Nigeria at 57: Clerics on how nation has fared – Part 1

‘We Must Get Rid Of Some Of Our Evil Tendencies If We Are To Make Progress As A Nation’

As the country clocks 57 today, clerics take a look at challenges of nationhood and how to make progress. CHRIS IREKAMBA and AYOYINKA JEGEDE report.

“To Make Progress, We Must Do Away With Nigerian Factor Syndrome’
(Rt. Rev. Dr. Benebo Fubara-Manuel, President, Christian Council of Nigeria (CCN) and Vice President, Fellowship of Christian Council and Churches in West Africa (FECCIWA)

How has Nigeria fared since gaining independence in 1960? This is a question that can only be answered with shame by most Nigerians. We have set up a few more infrastructures on padded budgets, but have put in place only the cheapest and weakest in any part of the world. We have roads and rail systems that last for only as long as a political administration, and airlines that often take longer to get us to our destinations than other forms of transportation. We have established many universities– federal, state and private– but have not improved on education and research in any significant way; rather, we now have an amazing number of ‘educated illiterates.’ We have many graduates that cannot write readable application letters and know that the letter ‘o’ is a consonant! We have set up political administrations that cannot be duplicated in any part of the world because of what we fondly call “the Nigerian factor” with pride and gusto. We have removed justice and fair play from our political systems, especially in the distribution of resources and have used the wealth of one part of the country to enrich the other in the name of unity.
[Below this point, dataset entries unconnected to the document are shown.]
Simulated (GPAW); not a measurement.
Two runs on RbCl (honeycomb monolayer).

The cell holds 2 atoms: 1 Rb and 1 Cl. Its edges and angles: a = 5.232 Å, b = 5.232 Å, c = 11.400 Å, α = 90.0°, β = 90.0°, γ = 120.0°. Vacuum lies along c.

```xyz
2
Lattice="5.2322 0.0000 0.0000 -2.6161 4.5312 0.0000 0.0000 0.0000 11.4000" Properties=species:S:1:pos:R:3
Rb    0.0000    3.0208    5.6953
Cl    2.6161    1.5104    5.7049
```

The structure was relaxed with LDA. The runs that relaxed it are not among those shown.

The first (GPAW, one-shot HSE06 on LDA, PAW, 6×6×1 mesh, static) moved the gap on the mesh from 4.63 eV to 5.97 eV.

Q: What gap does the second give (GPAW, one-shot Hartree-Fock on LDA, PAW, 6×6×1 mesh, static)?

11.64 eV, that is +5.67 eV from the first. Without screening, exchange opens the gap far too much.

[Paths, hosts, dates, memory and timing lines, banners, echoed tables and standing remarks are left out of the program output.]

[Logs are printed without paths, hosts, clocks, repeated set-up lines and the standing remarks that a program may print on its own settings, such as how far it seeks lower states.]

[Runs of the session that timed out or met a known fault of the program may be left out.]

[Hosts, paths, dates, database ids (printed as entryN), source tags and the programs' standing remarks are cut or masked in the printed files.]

We have killed one another in the name of God and imported into our country the worst forms of terrorism. We now live in self-made prisons in the name of security. We have increased the number of our religious houses, but have not changed our ethics in any significant way. It is by the great mercy of God that we have not completely destroyed one another. It is by the love of God that we can still smile in spite of our sufferings and that there are still people of hope shouting and fighting for change and justice. We have been blessed so by God, that our natural resources are not yet completely greedily depleted and that there are still voices reminding us of the close connection of environmental and ecological responsibility to our food production, health and general prosperity. We have been so blessed by God, that we still have an opportunity to reflect on how we have fared as a nation. And I hope each and every one of us will commit to lasting change for the good of our children.

‘At 57, We Are Still Far Behind Expectations’
(Prof. Dawud O. S. Noibi Obe, Executive Secretary, Muslim Ummah of South West Nigeria (MUSWEN).

As Nigeria marks its 57th year as an independent nation, it is imperative that we recognise the fact that we are still far behind expectations, given our almost peculiar potentials. Allah, in His mercy, has blessed us with ample resources for development, human and material, which we have either grossly under-utilised or terribly misused.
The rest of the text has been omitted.